The University of Texas at Arlington

The University of Texas at Arlington

UTA Planetarium

UTA Planetarium

Ask the Astronomer Q&A

Tag: "pluto"

  • Gliese 710, an Orange dwarf star, will be headed our way in 1.5 million years. Gliese 710 is expected to come within 1.1 light years of our Solar System, perturbing the Oort Clouds and its comets. Can it grab some of the moons of the giant gas planets (Jupiter, etc) and make them satellites for itself, re-arranging our Solar System?
  • It is not likely that Gliese 710 will have any effect on the moons of the gas giant planets because 1.1 light years is still a very long way away. For reference, the Sun is about 8 light minutes away from Earth. Pluto is about 5.6 light hours away from the Sun. At 1.1 light years away, Gliese will be over 5 trillion miles from the solar system. This may be close enough for the star’s gravity to have an effect on the edge of the Oort Cloud, as you mentioned, but this will likely mean an increase in meteor showers and comets. It would not completely rearrange our solar system.

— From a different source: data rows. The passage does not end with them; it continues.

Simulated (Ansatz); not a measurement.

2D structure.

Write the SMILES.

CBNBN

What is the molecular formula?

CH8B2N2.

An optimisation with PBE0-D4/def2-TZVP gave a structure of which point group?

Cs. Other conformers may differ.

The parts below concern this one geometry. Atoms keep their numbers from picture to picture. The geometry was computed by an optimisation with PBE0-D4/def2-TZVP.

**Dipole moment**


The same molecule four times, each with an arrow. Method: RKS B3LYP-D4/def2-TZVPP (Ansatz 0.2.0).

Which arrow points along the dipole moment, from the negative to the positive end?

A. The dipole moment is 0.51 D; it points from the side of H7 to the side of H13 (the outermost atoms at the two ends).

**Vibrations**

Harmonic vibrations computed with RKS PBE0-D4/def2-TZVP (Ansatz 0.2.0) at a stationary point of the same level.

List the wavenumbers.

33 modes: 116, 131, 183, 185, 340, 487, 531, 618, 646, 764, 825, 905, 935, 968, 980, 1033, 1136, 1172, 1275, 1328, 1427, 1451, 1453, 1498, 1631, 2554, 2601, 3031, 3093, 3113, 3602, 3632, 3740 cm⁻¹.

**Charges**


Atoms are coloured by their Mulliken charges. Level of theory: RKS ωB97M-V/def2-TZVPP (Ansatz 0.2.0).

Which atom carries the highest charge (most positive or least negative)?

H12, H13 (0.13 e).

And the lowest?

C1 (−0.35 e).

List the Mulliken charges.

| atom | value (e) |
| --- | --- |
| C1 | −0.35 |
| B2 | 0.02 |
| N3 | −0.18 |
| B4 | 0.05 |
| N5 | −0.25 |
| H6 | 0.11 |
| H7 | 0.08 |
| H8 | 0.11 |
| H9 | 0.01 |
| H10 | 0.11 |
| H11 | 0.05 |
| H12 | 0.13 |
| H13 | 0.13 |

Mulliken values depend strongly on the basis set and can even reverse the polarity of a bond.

    (Tags:  brown dwarf  earth  gravity  jupiter  meteor  planet  pluto  saturn  solar system)
  • How does the Sun's gravity keep Pluto in orbit, since it is so far away?
  • The Sun’s gravitational effect extends infinitely away from an object. The size and distance of the objects does not matter. In order to stay in orbit around the Sun, an object just has to follow Kepler’s Law of Motion: a^3=p^2. Where a is the semi-major axis and p is the period of rotation. In Pluto’s case a=39.264 AU (1 AU is equal to the distance between the Earth and the Sun – so Pluto is 39 times farther from the Sun than Earth is) and it’s period, p, is just over 246 years.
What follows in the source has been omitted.